Marchand LN112 MM & MC Tube Phono Preamp

I don’t know about you, but I still quite enjoy seeing tubes on full display when it comes to the design philosophy behind certain types of analog gear. Case in point: the simply tube-ariffic look of Marchand’s LN112 tube phono preamp.

According to Marchand company president Phil Marchand, the LN112 tube phono preamp is available in two versions: the LN112-AA (for MM) and the LN112MC-AA (for MC). The LN112 provides precision amplification and RIAA correction, and the standard input load is 47kohm and 120pF for MM (and, as Marchand adds, others are available). The preamp uses four 12AX7WA dual triode tubes. The RIAA network uses a passive configuration, and the power for the filaments is regulated at 12VDC, using an internal voltage regulator. A DC/DC converter steps the 12V to 240VDC plate voltage.

Other LN112 features include one pair of heavy-duty gold RCA connectors each for both input and output, and a binding post near the input connectors for grounding. The LN112 can be powered directly from a 12V lead-acid battery, or from AV with the included adapter.


Meanwhile, the MC version sports a set of high-performance Jensen MC transformers built into the unit, and are said to give an additional 20dB of gain.

A full array of specs for the MarchandLN112 phono preamp appears below, following pricing and contact information.

The MM version, the Marchand LN112-AA, has an SRP of $1,100. The MC version, the LN112MC-AA, has an SRP of $1,400.

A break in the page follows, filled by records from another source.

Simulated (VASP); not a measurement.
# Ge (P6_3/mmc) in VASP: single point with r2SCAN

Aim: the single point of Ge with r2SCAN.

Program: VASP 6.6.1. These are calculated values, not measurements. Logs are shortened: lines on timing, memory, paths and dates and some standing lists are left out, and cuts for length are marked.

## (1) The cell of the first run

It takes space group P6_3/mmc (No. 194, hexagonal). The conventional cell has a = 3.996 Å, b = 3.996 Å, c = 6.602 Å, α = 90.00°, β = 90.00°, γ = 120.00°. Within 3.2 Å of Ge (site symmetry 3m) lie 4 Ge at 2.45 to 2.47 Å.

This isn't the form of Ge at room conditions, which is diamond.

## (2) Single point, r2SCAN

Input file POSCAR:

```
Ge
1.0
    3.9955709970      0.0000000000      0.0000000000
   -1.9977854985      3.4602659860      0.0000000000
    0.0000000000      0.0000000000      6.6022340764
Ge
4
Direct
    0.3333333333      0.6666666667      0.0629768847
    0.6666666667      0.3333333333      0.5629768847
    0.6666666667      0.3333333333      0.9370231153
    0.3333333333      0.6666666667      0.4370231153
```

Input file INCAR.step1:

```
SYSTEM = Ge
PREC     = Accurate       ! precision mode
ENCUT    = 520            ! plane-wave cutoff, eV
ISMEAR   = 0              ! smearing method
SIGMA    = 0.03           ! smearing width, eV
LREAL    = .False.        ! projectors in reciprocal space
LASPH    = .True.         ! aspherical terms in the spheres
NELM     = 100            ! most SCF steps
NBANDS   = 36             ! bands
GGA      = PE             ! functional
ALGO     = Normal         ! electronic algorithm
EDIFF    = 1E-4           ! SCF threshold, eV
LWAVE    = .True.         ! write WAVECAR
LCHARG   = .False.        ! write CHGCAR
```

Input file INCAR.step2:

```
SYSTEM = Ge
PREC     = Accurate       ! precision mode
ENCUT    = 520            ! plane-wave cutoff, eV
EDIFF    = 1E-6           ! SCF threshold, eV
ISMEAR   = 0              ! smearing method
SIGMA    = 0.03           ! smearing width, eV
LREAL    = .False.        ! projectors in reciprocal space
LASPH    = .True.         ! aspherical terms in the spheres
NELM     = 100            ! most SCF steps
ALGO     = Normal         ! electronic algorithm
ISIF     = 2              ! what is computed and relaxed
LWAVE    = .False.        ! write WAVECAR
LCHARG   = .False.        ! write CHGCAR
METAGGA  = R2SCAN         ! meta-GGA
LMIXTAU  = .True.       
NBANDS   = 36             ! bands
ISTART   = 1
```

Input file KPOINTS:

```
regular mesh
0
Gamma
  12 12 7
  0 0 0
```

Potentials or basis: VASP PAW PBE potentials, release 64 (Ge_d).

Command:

For more about Marchand, go here.
To find out how and where to buy Marchand products, go here.


(LN112-AA version [MM], $1,100; LN112MC-AA version [MC], $1,400)

Frequency response: 20Hz-20KHz ±0.25dB
Input impedance: MM: 47kohm + 120pF (others on request); MC: 10ohm
Output Impedance: 500ohm
Gain: MM: 40dB at 1kHz; MC: 60dB at 1kHz
Signal-to-Noise ratio: MM: 82dB ref. 5mV input at 1kHz, A-weighted; MC: 82dB ref. 0.5mV input at 1KHz, A-weighted
Input noise voltage: 0.04uVRMS, A-weighted
Output load: 10kohm (or higher)
Max output voltage: 7VRMS
Dimensions (w/h/d): 4 x 5 x 8in


JACK L's picture


$1,100 to buy a MM phonostage is heck a good deal, even if it were made off shore.

But this tube phonostage employs switch mode power supply (SMPS)!!

Why? To save cost apparently ?

A typical SMPS for audio use switching frequency up to 2MHz with EMI noise about 10KHz - within the audio frequency.

Looking at the shielding layout of the switching power supply inside the box, I am not that impressed at all !

If it were a phonostage using only solidstate devices in the audio circuitry, e.g. FETs, transistors or op-amps, it is still logical to a SMPS - 100% solidstate pre-Amp !

But this is ALL-tube phonostage but with a HF SMPS - a hybrid design with a EMI noisy power supply !!!!! Hopefully, its built-in EMI noise suppression is effective enough !

But as a die-hard analogue handyman, it is not my cup of tea !


Jim Hagerman's picture

Keep in mind that traditional (large and expensive) B+ power supplies that convert AC line voltage to DC are switching types as well!!!

They switch at double the line frequency, or 120Hz in North America. Yeah, right there in the middle of the audible spectrum. You hear this as hum or buzz.

A high frequency switcher (on the other hand) switches at an ultrasonic frequency, typically around 100kHz. This is much easier to filter out and is inaudible at the same time!

Which would you actually prefer?

No, high frequency switchers do NOT introduce 10kHz noise. And yes, this is all about reducing size and cost. Is that really a bad thing?

I was probably the first to introduce this technology to tube phonostages with my Cornet3 design roughly ten years ago. Today I am shipping the Trumpet MC as well, kindly reviewed right here in the AP pages by MF himself...

phil marchand's picture

The reason for the switch-mode power supply is that I wanted to fit it into the small base. Indeed, the supply runs at 100KHz so any harmonics cannot be heard. Also, having a 60Hz transformer in the base might cause hum. We can supply an external linear supply on a custom basis. There is also a MC version available with Jensen transformers. Phil Marchand, President, Marchand Electronics Inc.